Friday, July 09, 2010
When I got back from vacation I gained 4# from going from 197 to 201. For some reason, I wasn't bothered by it. I guess I knew when I went back to the grind, I'd lose it again and some. That is what we are all about, right?
On Wednesday, my first full day back, I walked 3 miles and dropped 2# on Thursday's weigh in. I figured it was water retention. Happy to see you leave.. See-ya.
Than, on Thursday, yesterday, I did nothing. I just tracked my food and did no exercise. I was sore from the 3 mile walk [Man, it sucks that you can lose all your training over just a few days.] I did on Wednesday and I had to get my 5 page paper done for my summer class. [It's due today.] This morning I dropped another pound.
WHAT is going on?! This is so weird. I basically dropped 3# in like two days. Weird! I kinda figure my body knew it wasn't suppose to be there so it didn't get settled in.. I don't know.
Today, I am still getting settled back into the groove of things.. I am going to go work out on the .
[Oh, I forgot.. I am going to try to restrain myself from the scale this weekend. Small steps.. small steps!]
Wednesday, July 07, 2010
Okay, I was going to add a comment to my other blog but um, it wasn't letting me so let's try this avenue instead.

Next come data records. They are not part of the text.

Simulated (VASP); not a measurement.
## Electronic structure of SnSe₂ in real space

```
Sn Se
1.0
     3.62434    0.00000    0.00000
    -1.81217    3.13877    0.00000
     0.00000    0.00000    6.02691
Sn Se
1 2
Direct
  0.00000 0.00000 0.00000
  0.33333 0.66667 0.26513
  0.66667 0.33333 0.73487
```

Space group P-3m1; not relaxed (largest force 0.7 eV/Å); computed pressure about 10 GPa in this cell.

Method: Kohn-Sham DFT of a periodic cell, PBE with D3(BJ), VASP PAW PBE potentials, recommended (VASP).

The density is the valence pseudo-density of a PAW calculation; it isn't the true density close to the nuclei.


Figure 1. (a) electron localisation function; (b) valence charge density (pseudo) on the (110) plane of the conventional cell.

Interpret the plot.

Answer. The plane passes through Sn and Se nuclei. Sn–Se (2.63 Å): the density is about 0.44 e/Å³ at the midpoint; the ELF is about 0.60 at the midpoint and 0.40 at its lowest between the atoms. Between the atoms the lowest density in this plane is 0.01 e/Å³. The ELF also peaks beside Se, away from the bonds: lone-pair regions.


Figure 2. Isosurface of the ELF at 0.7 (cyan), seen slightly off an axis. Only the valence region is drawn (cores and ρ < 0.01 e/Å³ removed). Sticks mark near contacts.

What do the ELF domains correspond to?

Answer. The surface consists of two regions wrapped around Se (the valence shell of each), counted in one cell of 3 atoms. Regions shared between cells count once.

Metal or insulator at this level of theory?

I decided my sister, the one picking me apart, isn't so bad. She is giving me $30 Itunes gift cards that she won. She doesn't have Itunes but I do! In turn I am going to make a CD.. I sure can do that!
With the Itunes gift cards, I am going to re-vamp my work out songs that I work out/walk to.
So far these are on the list to purchase...
---Rude Boy by Rhianna
---Love Like Crazy by Lee Brice
---Rehab by Rhianna
---I Pray For You by Jaron and The Long Road to Live
As you may have figured out, I listen to lots of country and some pop/punk. What are some of your favorite songs?! What are the must haves?!
Wednesday, July 07, 2010
I think my mini-vacation was just want I needed.. it really helped me relax about my weight loss. I think I was getting kinda burnt out so what I did these past few days was absolutely nothing! I didn't walk.. not even in the parade I was in. In fact, I let myself eat like 6 bars that day. Besides the exercise, I let myself not track my food and just enjoy myself. And, I did.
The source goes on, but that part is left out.